Newcastle slump warns Tottenham that Champions League qualification is no golden ticket
Ange Postecoglou has not mentioned Newcastle by name, but the Tottenham head coach has repeatedly used Saturday’s opponents as an example of why he will never target a top-four finish.
“I keep saying it, I look at the teams who made the Champions League this year and that wasn’t the catalyst for them kicking on,” Postecoglou explained this month.
For Postecoglou, Newcastle and Manchester United demonstrate that progress is not always linear and finishing in the top four is not a “golden ticket” to reaching another level.
Newcastle go into Saturday’s lunchtime kick-off 13 points behind Postecoglou’s side after failing to build on last season’s fourth-placed finish, and the Magpies are a timely reminder to Spurs that elite European football will stretch a thin squad to the limit.
Spurs, though, should be in a healthy position to strengthen in the summer transfer window and, medium-term, there is good reason to think they can avoid the kind of drop-off suffered by Eddie Howe’s side.
When the Saudi-backed Public Investment Fund (PIF) completed its takeover of Newcastle in 2021, it was easy to wonder if Spurs would be among the biggest losers from another state-backed project in the Premier League.
Newcastle’s rapid progress under Howe suggested those concerns were justified, but today the picture is very different, largely due to strict spending rules.
Premier League clubs on Thursday agreed to introduce new financial controls for the 2025-26 season that will limit the percentage of revenue they can spend on wages and fees, replacing the current profit and sustainability rules (PSR).
The ‘squad cost controls’, voted through unanimously by all 20 clubs, will set a 70 per cent limit on how much annual revenue can be spent on player costs — including transfer fees and wages — for clubs in Europe, and an 85 per cent limit for clubs not in UEFA competitions.
It is too early to predict the full impact of the changes, with further details still to be ironed out before the Premier League’s AGM in June, but the likely upshot is that Spurs, who posted revenue of £549.6million last year, should continue to be in a strong position to keep spending.

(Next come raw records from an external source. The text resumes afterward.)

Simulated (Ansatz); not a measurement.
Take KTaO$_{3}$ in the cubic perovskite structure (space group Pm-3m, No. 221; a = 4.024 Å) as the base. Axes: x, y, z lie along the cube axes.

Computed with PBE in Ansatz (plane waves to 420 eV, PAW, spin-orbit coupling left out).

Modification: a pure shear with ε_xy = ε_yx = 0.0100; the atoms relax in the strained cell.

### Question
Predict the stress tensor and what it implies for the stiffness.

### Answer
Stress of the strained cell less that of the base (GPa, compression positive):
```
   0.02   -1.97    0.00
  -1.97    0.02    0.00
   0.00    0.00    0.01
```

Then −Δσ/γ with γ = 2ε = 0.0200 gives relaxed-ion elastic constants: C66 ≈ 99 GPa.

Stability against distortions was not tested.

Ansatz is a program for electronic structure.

Newcastle, whose own revenue for last season was less than half of Tottenham’s, at £250.3m, will be in an altogether stickier bind, despite their Saudi cash.
“Five of the ‘Super League Six’ can spend a lot more money, along with financial teacher’s pet Brighton,” wrote financial expert Kieran Maguire on X, when assessing the possible impact of the new rules.
“Aspirational and ambitious clubs such as Aston Villa, Nottingham Forest and Newcastle, who want to spend more money, will not be able to do so and instead need to cut.”
Spurs, who posted revenue of £549.6million last year, should continue to be in a strong position to keep spending
Spurs have already demonstrated their spending power and allure at Newcastle’s expense by beating them to the £50m signing of James Maddison last summer, and going forward they should continue to be the bigger player in the market, particularly if chairman Daniel Levy can find the minority shareholder he is seeking.
So, this is the backdrop to Spurs’s first visit to St James’ Park since their humiliating 6-1 defeat under interim boss Cristian Stellini a year ago. It is a measure of how quickly Postecoglou has transformed the club that the result now seems like a distant memory — and a Spurs win could see them take hold of the race for fourth this weekend, with Villa visiting Arsenal on Sunday.
He may not care about the top four, but defeats for Liverpool and West Ham in Europe on Thursday night have reduced the chance of the Premier League being awarded a fifth Champions League place, increasing the jeopardy in Spurs’s head-to-head with Villa.